Probe into €50m sweetener behind Dell move

Top European officials are to investigate a €50m aid package the Polish Government used to attract computer giant Dell away from Ireland, it was confirmed tonight.

The sweetener was agreed with senior executives at the US multinational as it looked to shift 1,900 jobs from its Irish manufacturing wing and open a new plant with a cheaper workforce in Lodz.

The European Commission said an in-depth investigation into how the deal was struck would be complete within six months.

Competition Commissioner Neelie Kroes said there were doubts whether the lucrative deal passed strict rules on state aid.

“We need to investigate all the effects of this aid to verify that it contributes to regional development and to ensure that it will not reinforce Dell’s position or create significant capacity in a market on the decline in the EEA,” Mr Kroes said.

Concerned parties, including the Government, will be able to offer their views on the €50m package.

The EC said it would rule on the aid package by July.

Dell intends to set up a new manufacturing plant in Lodz turning out PC desktops, notebooks and servers creating up to 3,000 jobs, making it eligible for regional aid as an area with an abnormally low standard of living and high unemployment.

EC officials will assess whether the aid is an incentive for investment and if the benefits outweigh the effect is has on competition.

Dell’s move east sees Ireland suffer one of its single biggest job losses in decades with 1,900 workers facing redundancy by next January.

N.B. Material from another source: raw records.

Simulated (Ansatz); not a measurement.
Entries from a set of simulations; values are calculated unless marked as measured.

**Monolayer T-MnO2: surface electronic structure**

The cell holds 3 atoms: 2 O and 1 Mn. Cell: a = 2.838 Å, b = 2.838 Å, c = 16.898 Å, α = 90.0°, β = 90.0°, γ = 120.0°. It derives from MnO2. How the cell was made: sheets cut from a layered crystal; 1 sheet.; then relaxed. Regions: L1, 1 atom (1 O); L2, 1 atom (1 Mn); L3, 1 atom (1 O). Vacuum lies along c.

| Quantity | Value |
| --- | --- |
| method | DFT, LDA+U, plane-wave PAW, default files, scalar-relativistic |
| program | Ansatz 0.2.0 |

The company pressed ahead with the cuts despite personal pleas to the firm’s founder Michael Dell by Tánaiste Mary Coughlan and Defence Minister and Limerick TD Willie O’Dea during a trade mission in Texas last year.

Local representatives in Limerick launched a withering attack on Dell chiefs and the Government as workers were eventually told manufacturing would cease almost two years after the cuts were first mooted.

Even though the computer firm insisted the 1,900 job cuts were only agreed this week, civic and business leaders claimed more could have been done to limit the impact.

Michael Noonan, local Fine Gael TD, called Dell’s pullout a debacle, claiming ministers knew three months ago the company would cease manufacturing.

“I believe the Government has handled the Dell situation very badly,” Mr Noonan said.

“It knew for at least a year that many Dell jobs were at risk, and knew for at least three months that all manufacturing at Dell, together with 1,900 jobs, was being transferred to Poland. But the Government sat on its hands and has done nothing effective.”

Maria Kelly, Limerick Chamber of Commerce chief executive, said: “We’ve been saying in the Chamber for quite a while that we were vulnerable.

“We have over-reliance on industry that is vulnerable and has a relatively high costs. We can’t expect to indefinitely keep manufacturing and the focus has to be on transferring to high end jobs.

“Certainly it would have been great if that scope had been on the 750 jobs over the last two years.”